Curtis adds: “RAF Northolt has a petrol filling station 105 metres from the runway threshold, encroaching into its cleared slope by 4.5 metres. In court the MOD argued that RAF Northolt could not shorten its declared runway distances because to do so would preclude it accepting larger business jet types which would cause a loss of revenue.”
“The CAA should have prevented this nonsense,” says Curtis. I always believed that the UK CAA put safety first, but now I am not so sure because over 10 months after the court case they have not yet acted to address this matter in any way. To say that we are disappointed with the Authority is an understatement – I would argue that the CAA is very close to moral bankruptcy over this matter.”

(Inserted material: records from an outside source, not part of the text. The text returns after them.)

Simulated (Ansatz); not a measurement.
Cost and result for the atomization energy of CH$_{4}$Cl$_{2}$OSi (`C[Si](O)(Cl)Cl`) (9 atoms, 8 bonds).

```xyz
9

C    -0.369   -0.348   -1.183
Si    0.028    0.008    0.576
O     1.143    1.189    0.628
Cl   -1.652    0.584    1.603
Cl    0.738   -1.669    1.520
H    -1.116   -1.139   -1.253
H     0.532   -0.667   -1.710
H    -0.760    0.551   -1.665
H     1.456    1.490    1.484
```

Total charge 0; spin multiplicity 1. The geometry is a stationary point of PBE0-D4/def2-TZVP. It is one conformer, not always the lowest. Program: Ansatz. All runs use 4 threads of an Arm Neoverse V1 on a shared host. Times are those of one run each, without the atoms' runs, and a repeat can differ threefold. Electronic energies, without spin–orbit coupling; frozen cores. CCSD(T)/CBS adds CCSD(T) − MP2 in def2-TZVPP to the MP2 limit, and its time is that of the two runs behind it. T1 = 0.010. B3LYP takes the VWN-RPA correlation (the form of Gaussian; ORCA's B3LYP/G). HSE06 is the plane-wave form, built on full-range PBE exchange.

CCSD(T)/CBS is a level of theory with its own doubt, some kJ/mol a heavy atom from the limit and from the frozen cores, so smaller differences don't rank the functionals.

A spokesman for the UK CAA said: “”We give the highest priority to the safe operation of civil aircraft in the UK. A legal ruling in 2014 clarified the CAA’s role in regard to safety oversight of civil aircraft operating from RAF Northolt. As with all our safety activity this oversight is kept under constant review. We are satisfied that civil operations at RAF Northolt are currently being conducted safely.”
This is not the first Freedom of Information request that Northolt has been forced to comply with. Last year someone challenged them to give details on how much they had spent attending EBACE. Some people would prefer a judicial review to having to reveal air show expenses.